(recasts paragraph nine for clarity)
SINGAPORE (ICIS)--China’s phenol and acetone prices in the domestic market are expected to stay high in 2018 on the back of strong demand from some the downstream industries, offsetting a planned increase in supply.
Phenol prices in the domestic market largely rebounded in the last quarter of 2017, along with commissioning of the first phenol-based cyclohexanone unit in China.
Acetone prices also move up on the back of strong downstream demand.
This, together with planned start-ups of some new downstream plants and the anti-dumping duties imposed on some imported derivatives, makes markets participants optimistic about the 2018 outlook.
Domestic suppliers are expanding production capacities to meet growing demand while running their plants at higher operating rate.
Given no changes in the attractive profits, domestic suppliers are likely to remain at high rates in the near term.
CNOOC and Shell Petrochemical Company (CSPC) plans to commission its 350,000 tonne/year phenol/acetone unit in the first quarter of 2018, and this will increase domestic supply.
According to statistics by ICIS, the unit will produce 18,000 tonnes of phenol and 10,000 tonnes of acetone per month, given normal operation.
Shell Chemical is planning to idle its newer 227,000 tonne/year phenol unit in Deer Park, the US, in the near future while the older, larger plant will be kept running, sources said.
While impact on local phenol supply will be limited, the shutdown will severely affect US’ phenol exports.
Meanwhile, the shutdown will reduce local acetone supply and in turn increase imports due to under production of acetone in the US as a co-product of phenol.

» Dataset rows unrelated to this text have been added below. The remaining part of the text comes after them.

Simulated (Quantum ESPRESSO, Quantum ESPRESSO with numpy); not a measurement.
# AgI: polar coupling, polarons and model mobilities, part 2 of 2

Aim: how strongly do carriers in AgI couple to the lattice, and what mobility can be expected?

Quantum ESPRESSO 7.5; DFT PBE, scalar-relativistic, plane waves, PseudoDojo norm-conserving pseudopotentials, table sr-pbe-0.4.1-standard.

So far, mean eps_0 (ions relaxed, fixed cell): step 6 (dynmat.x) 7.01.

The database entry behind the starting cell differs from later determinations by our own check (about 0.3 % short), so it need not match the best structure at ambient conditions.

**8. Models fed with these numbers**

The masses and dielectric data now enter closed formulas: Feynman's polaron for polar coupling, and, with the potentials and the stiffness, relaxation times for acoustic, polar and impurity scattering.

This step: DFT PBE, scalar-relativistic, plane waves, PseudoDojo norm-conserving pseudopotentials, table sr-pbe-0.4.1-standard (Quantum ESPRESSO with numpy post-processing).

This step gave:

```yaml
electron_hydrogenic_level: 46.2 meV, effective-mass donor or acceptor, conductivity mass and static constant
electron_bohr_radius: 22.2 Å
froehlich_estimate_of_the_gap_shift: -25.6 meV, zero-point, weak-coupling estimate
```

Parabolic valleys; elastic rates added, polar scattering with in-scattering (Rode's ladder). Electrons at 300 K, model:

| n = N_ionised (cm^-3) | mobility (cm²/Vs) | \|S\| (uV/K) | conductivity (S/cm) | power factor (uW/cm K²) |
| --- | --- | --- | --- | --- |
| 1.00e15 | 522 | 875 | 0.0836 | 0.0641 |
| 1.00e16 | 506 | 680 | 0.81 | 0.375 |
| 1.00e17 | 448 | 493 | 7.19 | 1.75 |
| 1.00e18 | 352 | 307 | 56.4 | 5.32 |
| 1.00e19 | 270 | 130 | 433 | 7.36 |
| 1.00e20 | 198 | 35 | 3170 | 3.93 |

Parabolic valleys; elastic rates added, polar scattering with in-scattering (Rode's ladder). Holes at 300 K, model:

Taiwan-based China Petrochemical Development Corporation (CPDC) will start its 150,000 tonne/year phenol-feed cyclohexanone unit at Nantong in Jiangsu Province, east China in the first quarter of 2018.
This will consume around 12,500 tonnes of phenol per month given normal operation of the unit.
Currently, Fujian Shenyuan New Materials has a phenol demand of 15,000-16,000 tonnes per month to run its 200,000 tonne/year cyclohexanone unit.
The two units totally need 27,000-28,000 tonnes of phenol every month.
For bisphenol A (BPA), another derivative of phenol, the Ministry of Commerce of China ruled that cargoes originating from Thailand constituted dumping, according to the news release at its official website on 9 November 2017.
This, together with short supply, pushes up BPA prices in the domestic market and in turn encourage domestic suppliers to hike their operating rates.
According to ICIS, the overall run rate has risen to around 85% at present, and most participants expect the situation to continue in 2018, which may increase demand for feedstock phenol and acetone.
Based on data from the China Customs, China’s monthly phenol imports average at 30,000 tonnes in 2017 with 26% from the US.
However, volumes from the US will be replenished from Asia or domestic suppliers along with the shutdown of US Shell’s unit in 2018.
Meanwhile acetone demand continues to increase on the back of substantial profits in downstream BPA, methl methacrylate (MMA) and methyl isobutyl ketone (MIBK) industries, but the level is not as strong as phenol.
The Ministry of Commerce of China ruled in November 2017 that BPA and MIBK originating from some countries constituted dumping.
This will lead to high anti-dumping duties and in turn prevent many import cargoes from flowing into the domestic market. Supply will tighten as a result, pushing up prices.
Thereby, domestic BPA and MIBK producers may raise their run rates propelled by generous profits, increasing demand for acetone.
Shandong Haili Chemical Industry’s 130,000 tonne/year acrylonitrile (ACN) unit will come on stream in early 2018, and the unit is heard equipped with a 50,000 tonne/year MMA unit.
Before completion of the MMA unit, the producer plans to purchase acetone to produce acetone cyanohydrin, and the cargoes will be provided to MMA producers, with a purpose to get profits in MMA businesses and consume co-product hydrocyanic acid from its ACN unit.
This will also increase demand for acetone.
The China acetone market has been subject to supply shortage for a long time.
Data show that imports accounted for 45% of total supply in the domestic market in 2016, indicating China’s strong demand for acetone imports.
However, the demand for imports may gradually decrease in the future along with start-ups of new units and rising run rates of existing units in China.
Besides, there is an expectation that acetone supply in the US may tighten after the announcement that US-based Shell Chemical will idle its older line in the US in mid-January 2018, needing volumes from other countries.
China-based suppliers may take the opportunity, actively exporting cargoes to balance domestic supply and demand.